Hacker News new | ask | show | jobs
by andy_xor_andrew 921 days ago
interesting how MCTS decoding is called out. that seems entirely like a software aspect, which doesn't depend on a particular chip design?

and on the topic of MCTS decoding, I've heard lots of smart people suggest it, but I've yet to see any serious implementation of it. it seems like such an obviously good way to select tokens, you'd think it would be standard in vllm, TGI, llama.cpp, etc. But none of them seem to use it. Perhaps people have tried it and it just don't work as well as you would think?

2 comments

It’s very difficult to implement, and requires training the network to use it.

I worked at DeepMind on projects that used MCTS. Even with access to the AlphaZero source code, it was very difficult to write an other implementation that got the same results as the original.

I'm really curious about this part:

> and requires training the network to use it.

I thought one of the benefits of MCTS was, if you already have your value network, then a general MCTS implementation can walk the tree of values created by that network. And so no special update to the model is necessary. But I'm probably wrong about this.

(also, it boosts my confidence to hear that even folks at DeepMind find MCTS difficult to implement :D Because I tried to implement a simple MCTS a few years back for a very small toy project. I was following a step-by-step explanation of how it worked, and even still, it was super difficult, and very prone to subtle bugs)

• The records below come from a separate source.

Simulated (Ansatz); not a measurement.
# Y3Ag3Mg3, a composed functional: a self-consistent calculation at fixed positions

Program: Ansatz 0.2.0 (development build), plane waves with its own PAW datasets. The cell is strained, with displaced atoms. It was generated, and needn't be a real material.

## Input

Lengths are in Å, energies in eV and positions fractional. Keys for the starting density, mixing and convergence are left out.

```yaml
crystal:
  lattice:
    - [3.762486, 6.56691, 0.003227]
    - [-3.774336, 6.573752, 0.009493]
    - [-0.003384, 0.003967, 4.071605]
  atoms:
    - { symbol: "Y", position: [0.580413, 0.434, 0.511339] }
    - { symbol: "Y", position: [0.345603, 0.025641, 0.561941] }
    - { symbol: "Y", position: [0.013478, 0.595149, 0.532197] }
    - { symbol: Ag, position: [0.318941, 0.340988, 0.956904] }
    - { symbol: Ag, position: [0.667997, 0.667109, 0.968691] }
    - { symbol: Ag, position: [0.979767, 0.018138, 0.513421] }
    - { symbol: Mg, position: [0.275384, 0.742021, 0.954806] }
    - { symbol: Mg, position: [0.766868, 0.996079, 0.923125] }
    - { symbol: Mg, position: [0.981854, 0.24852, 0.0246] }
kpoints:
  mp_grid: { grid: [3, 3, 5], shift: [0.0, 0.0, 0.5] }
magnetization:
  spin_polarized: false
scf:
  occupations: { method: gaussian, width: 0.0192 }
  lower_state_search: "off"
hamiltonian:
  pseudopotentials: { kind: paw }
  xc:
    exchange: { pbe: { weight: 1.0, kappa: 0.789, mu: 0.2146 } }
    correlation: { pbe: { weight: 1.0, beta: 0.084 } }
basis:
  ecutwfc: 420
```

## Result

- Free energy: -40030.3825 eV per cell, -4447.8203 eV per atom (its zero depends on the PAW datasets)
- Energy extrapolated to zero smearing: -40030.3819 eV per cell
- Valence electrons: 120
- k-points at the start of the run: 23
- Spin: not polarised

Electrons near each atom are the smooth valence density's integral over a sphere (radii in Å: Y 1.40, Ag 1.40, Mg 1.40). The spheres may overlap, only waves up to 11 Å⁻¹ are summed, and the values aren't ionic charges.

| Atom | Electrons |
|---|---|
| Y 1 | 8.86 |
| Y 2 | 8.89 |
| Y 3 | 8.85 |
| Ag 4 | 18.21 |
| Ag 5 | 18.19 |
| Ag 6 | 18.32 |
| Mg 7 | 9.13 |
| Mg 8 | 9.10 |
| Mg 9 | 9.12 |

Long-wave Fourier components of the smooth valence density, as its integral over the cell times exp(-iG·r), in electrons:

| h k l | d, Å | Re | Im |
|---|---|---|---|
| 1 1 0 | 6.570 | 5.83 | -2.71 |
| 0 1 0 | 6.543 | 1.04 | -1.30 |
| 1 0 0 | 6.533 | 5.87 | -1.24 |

Ah, well you could use a standard value network, but it’d end really slow, so you probably want to train a smaller one and rely on the implicit ensembling that MCTS does to make it better.

In my experience, PUCT does a lot better than UCT, so you want to also have a prior network.

You don’t have to train a new network, but in my experience, it works much better. I haven’t spent a ton of time using off the shelf networks with MCTS though. Maybe it works great.

very subtle bugs is the MCTS experience. Particularly once parallelism is involved.

really interesting! thanks for the info!
Doesn't MCTS imply that you'd have to generate a whole tree of tokens? Instead of maybe a 200 token response, you'd have to generate several thousand tokens as you explore the tree?